Tabou et transgressions
Actes du colloque organisé par le Collège de France, Paris, les 11-12 avril 2012
Jean-Marie Durand, Michaël Guichard, Thomas Römer
This colloquium brought together biblical scholars, Assyriologists and scholars of Antiquity to discuss the question of taboo and its transgressions, from the perspective of their disciplines and through their particular corpus of texts: Bible, literary or archeological evidences from Mesopotamia, Ancient Greece, Ancient Egypt and the Mamelouk period… On the one side, the contributions highlight the absence of a term that would be the equivalent of the word “taboo”, originally borrowed from the Polynesian languages by last century’s anthropologists. It appears however that several characteristics connected to this concept are recurring in the societies under scrutiny.
Thus, several contributions indicated the importance of food prohibitions as identity markers. These “table manners”, such as the blood interdiction in ancient Israel, allow a group to establish its own boundaries from the inside, and to define its modes of belonging and recognition. It also happens that specific diets are used to describe a group from the outside. It can prove unjustified and caricatural, as is the case for the pork-less diet attributed to the Egyptians by Herodotus, or, on the contrary, reflect a socio-historic reality, like in the case of the Amorites, a nomadic tribe which ate desert truffles and raw meat. The identity function of diets is also highlighted in interethnic meetings, when minority groups, like the Jews in the Hellenistic periods, were forced to adapt their practice to avoid being excluded from the city’s circles of influence.
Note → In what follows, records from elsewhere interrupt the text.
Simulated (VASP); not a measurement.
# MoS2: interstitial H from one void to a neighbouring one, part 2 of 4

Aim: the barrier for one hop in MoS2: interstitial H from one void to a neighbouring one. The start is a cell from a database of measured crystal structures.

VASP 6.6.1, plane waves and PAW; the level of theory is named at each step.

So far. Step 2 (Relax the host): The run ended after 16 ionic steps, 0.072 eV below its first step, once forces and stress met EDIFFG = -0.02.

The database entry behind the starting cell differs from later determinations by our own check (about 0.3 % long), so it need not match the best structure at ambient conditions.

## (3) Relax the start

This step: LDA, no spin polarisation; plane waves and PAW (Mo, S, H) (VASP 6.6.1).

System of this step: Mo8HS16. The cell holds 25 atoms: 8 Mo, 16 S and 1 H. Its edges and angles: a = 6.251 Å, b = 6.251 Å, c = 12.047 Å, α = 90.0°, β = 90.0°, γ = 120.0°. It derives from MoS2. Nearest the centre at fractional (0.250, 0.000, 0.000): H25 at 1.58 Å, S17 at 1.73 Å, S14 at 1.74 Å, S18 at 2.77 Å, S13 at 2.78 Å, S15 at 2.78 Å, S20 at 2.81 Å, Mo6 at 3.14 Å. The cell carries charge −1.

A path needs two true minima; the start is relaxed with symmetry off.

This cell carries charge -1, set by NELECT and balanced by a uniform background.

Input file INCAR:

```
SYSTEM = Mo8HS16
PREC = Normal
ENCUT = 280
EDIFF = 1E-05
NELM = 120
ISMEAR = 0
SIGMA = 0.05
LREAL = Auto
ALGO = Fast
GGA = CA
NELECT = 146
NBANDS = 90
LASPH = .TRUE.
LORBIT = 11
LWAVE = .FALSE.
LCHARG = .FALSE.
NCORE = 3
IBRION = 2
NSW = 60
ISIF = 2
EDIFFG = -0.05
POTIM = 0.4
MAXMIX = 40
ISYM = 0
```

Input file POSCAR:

Sexual intercourse is a domain where laws hold little sway and where taboos help to define limits. Thus, prostitution in Ancient Israel was discussed as well as the metaphorical use of prostitution in prophetic discourse. Other contributions also analyzed the problem of interethnic marriages that blur the boundaries of the community, and the possibility, in extreme situations, to defy fundamental prohibitions such as incest in order to preserve other group values.
“Contact taboo” were also considered. They characterize exclusive places, like a sanctuary or the house of a high priestess, the entrance of which is limited solely to the initiated. Some objects, such as war spoils, or some people, like first-borns, receive a sacred character that necessitates that they be set aside from the group. Conversely, for them to be integrated, one is conditioned by the observance of a ritual or of postures that insure the protection of the remainder of the group.
In order to understand prohibitions and various regulations, one needs to be aware of the economical and social context in which they develop as well as of the collective imaginary to which they refer. Thus Assyrians put into place a fundamental distinction between what is voluntary and involuntary. Taking into account involuntary mistakes allows explaining any type of trouble that is related to the behavior of the one affected by trouble. This sense of responsibility generates new prohibitions established by hemerology, which sets auspicious and inauspicious days. Knowing these days limits the risk for unconscious mistakes. For their part, the founding texts of Judaism at the Persian time express an ideal where law should be placed under the authority of the temple. The law of retaliation (lex talionis) and the penalties of mutilations it implies is here indicative more of an ideological construction than of a historical reality.